🎓 Complete all tutorials to earn your Free MLOps Engineer Certificate
Shareable on LinkedIn • Verified by AITutorials.site • No signup fee
☁️ Why Cloud Deployment?
You've containerized your ML model with Docker. Now you need to deploy it to production where millions of users can access it. Running on your laptop isn't an option. A single server won't handle the traffic. You need scalability, reliability, and global reach.
Cloud platforms solve this by providing managed infrastructure, automatic scaling, load balancing, monitoring, and deployment tools specifically designed for ML workloads.
Auto-Scaling
Handle traffic spikes automatically - scale from 10 to 10,000 requests/second
Global Reach
Deploy to multiple regions for low latency worldwide
Reliability
99.99% uptime SLAs with automatic failover
Cost Efficiency
Pay only for what you use - no idle server costs
⚠️ Cloud Complexity: While powerful, cloud platforms have steep learning curves. This tutorial focuses on practical deployment patterns you'll actually use in production.

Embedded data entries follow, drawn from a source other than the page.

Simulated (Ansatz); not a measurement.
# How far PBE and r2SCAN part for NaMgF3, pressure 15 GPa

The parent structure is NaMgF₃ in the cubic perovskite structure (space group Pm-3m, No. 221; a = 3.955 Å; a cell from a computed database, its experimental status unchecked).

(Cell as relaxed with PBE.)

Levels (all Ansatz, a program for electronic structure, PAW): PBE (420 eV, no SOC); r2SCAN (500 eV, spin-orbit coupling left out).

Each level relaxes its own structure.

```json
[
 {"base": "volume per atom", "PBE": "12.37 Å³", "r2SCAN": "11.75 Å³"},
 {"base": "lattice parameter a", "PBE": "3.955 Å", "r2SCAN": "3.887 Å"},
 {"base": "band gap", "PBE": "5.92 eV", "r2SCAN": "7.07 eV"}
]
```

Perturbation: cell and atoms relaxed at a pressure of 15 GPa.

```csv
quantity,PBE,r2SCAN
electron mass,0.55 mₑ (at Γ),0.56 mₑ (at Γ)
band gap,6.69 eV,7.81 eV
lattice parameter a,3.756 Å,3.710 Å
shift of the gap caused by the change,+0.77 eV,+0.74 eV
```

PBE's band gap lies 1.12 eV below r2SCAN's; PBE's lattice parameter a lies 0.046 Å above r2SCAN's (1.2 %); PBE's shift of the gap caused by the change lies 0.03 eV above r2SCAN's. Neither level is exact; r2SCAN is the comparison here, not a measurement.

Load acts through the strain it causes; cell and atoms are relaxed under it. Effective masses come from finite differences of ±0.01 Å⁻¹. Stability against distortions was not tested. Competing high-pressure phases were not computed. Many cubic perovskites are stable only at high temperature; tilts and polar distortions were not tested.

🏢 Cloud Platform Comparison
| Feature | AWS SageMaker | Google Cloud AI | Azure ML |
|---|---|---|---|
| Market Share | ✅ #1 (32%) | #3 (10%) | #2 (23%) |
| ML Services | Most comprehensive | ✅ TensorFlow native | Best for .NET |
| Ease of Use | Moderate | ✅ Easiest | Moderate |
| Pricing | Competitive | ✅ Cheapest compute | Competitive |
| GPU Options | ✅ Most variety | TPU available | Good variety |
| Enterprise | ✅ Most mature | Strong | ✅ Best MS integration |
| Deployment Speed | Fast | ✅ Fastest | Fast |
💡 Which to Choose?
- AWS: If you need maximum flexibility and already use AWS
- Google Cloud: If you use TensorFlow or want simplicity
- Azure: If you're in the Microsoft ecosystem
- Multi-cloud: Abstract with Kubernetes for portability
🟠 AWS SageMaker Deployment
What is SageMaker?
Amazon SageMaker is a fully managed ML platform that handles training, tuning, and deployment. It supports any framework (scikit-learn, PyTorch, TensorFlow, XGBoost).
Deployment Options
- Real-time endpoints: Persistent, low-latency predictions
- Batch transform: Process large datasets offline
- Serverless inference: Auto-scaling, pay-per-invocation
- Asynchronous inference: Long-running, queued requests
Deploying a Scikit-learn Model
"""
Deploy sklearn model to SageMaker
"""
import sagemaker
from sagemaker.sklearn import SKLearnModel
from sagemaker.predictor import Predictor
import boto3
import joblib
# 1. Save model with entry point script
# model.py (inference script)
"""
import joblib
import numpy as np
def model_fn(model_dir):
'''Load model from directory'''
model = joblib.load(f'{model_dir}/model.joblib')
return model
def predict_fn(input_data, model):
'''Make predictions'''
return model.predict(input_data)
"""
# 2. Upload model to S3
session = sagemaker.Session()
bucket = session.default_bucket()
# Upload model artifact
model_data = session.upload_data(
path='model.tar.gz', # tar.gz with model.joblib and model.py
bucket=bucket,
key_prefix='sklearn-model'
)
# 3. Create SageMaker model
sklearn_model = SKLearnModel(
model_data=model_data,
role='arn:aws:iam::YOUR_ACCOUNT:role/SageMakerRole',
entry_point='model.py',
framework_version='1.0-1',
py_version='py3'
)
# 4. Deploy to endpoint
predictor = sklearn_model.deploy(
initial_instance_count=1,
instance_type='ml.m5.large',
endpoint_name='iris-classifier'
)
# 5. Make predictions
import numpy as np
data = np.array([[5.1, 3.5, 1.4, 0.2]])
prediction = predictor.predict(data)
print(f"Prediction: {prediction}")
# 6. Clean up (delete endpoint to stop billing!)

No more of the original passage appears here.